Privatization reduces public revenues, as well.
from Vox
George Papaconstantinou, Greece's minister of finance, announced on Monday a plan to create a sovereign wealth fund, a sort of Greek “Treuhandanstalt” that would implement the ambitious privatization programme agreed with the EU and the IMF. The plan should raise approximately €50 billion by 2015.
- About €15 billion, within 2013, should come from the concession of the port of Piraeus and the privatization of a luxury resort on the Athenian coast;
- The remaining €35 billion should come from airports, ports, the sale of the government share of the OTE telephone company (30 per cent), the privatization of public utilities, tourism, and a restructuring of the state-owned Greek Agricultural Bank (Hope 2011).
This is an ambitious agenda that would reduce Greece's outstanding debt €300 billion by approximately 17 per cent.
Doing the maths
The EU has already approved a loan extension of three years (until 2021) from the European Financial Stability Facility (EFSF), plus a one-point cut on the loan’s interest rate (Hope 2011). In return for privatizations, Greece would obtain the opportunity to sell bonds to the EFSF in the very likely event that it does not regain market access by 2012.
The Dutch and Germans seem adamant in calling for privatization. While worthwhile on its own merit, will privatization solve Greece's liquidity and solvency problems? I believe that for this to happen, the privatizations would have to make the privatized entities very much more profitable than they were when government-owned – an outcome that markets do not seem to share, at least for now.
Consider the following simple numerical example. Suppose that Greece’s debt is equal to €100, and the government‘s revenue comes from two sources. The first is tourism. Suppose it is certain and equals €74. The second, which we suppose is uncertain, is revenue from the public management of islands’ ports. In the “good state”, which happens, say, one third of the time, it equals €30; in the “bad state” which happens two thirds of the time, it equals €15. Thus the expected government revenues from ports is €20 (= 1/ 3 x 30 + 2/3 x 15), which added to the tourism revenues (74), totals €94, compared with a debt of €100. Supposing that the country is expected to be insolvent and creditors refuse to lend new money, Greek debt would be priced at 94 cents on the euro in my simple illustration.
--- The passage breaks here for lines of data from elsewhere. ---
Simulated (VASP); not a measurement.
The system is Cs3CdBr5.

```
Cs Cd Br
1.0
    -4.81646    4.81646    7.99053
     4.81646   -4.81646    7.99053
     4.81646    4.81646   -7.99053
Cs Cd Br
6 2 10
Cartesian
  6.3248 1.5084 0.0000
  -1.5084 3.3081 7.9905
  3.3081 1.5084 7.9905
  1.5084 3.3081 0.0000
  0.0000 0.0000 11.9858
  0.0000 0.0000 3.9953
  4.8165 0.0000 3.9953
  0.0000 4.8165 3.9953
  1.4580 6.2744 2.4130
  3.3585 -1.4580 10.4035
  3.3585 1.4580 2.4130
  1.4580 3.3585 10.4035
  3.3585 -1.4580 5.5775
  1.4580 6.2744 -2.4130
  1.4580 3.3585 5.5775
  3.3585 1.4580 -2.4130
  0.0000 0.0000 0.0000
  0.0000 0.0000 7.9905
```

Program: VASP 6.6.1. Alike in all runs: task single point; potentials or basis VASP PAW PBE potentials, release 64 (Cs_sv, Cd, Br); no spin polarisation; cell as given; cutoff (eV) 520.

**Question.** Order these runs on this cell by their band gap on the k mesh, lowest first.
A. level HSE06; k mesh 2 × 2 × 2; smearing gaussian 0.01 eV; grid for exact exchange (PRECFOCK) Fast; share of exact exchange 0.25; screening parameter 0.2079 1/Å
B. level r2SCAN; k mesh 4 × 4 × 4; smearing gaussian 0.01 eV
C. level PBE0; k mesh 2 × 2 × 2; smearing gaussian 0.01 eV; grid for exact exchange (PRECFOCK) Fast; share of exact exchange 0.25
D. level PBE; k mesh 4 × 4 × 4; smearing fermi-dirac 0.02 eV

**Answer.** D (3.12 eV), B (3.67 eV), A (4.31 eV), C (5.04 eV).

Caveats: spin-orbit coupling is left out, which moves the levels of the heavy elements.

Privatisation reduces public debts and public revenues
Now suppose that the government privatizes the ports. If private operators have the same efficiency as the public sector, the government can collect an extra €20 from the port sale. As the debt continues to trade at 94 cents, the government can now buy up €21.28 (=20/0.94) of debt, leaving €78.72 outstanding. But obviously, the government would be left with only tourism revenue, €74, so that privatization does not make it more solvent. Both its debts and its revenues have fallen.
Obviously, reducing debt and revenue does not help unless the market price of the privatized assets exceeds the present value of the current expected revenue of these assets.
In order to ensure that Greece can regain access to financial markets, the private sector should achieve very substantial profitability gain. In the simple, illustrative example, it is possible to come up with a very precise number. The increased value of the assets when in private hands would have to be at least 35 per cent. Assume that private management increases the probability of good outcome to four fifths (and reduces that of a bad one to one fifth), then the government could raise €27 (= 30 x 4/5 + 15 x 1/ 5) from the ports’ privatisation. Since the debt would now sell at par, this would leave only €73 of debt outstanding which the government could service just with tourism income (€74).
This example shows that even a large-scale privatization (about 20 per cent of outstanding debt) can solve a country’s solvency problem only if it achieves a substantial increase in the profitability of the privatized entities (equal here to 35 per cent = 27/24 -1). This is a high number compared with even the most favourable estimates of the positive effects of privatizations surveyed in Megginson and Netter (2001). Moreover, the announcement of such a programme should be immediately reflected in a rise of the secondary market price of the debt, a feature that, unfortunately, we have (yet) to observe for Greece.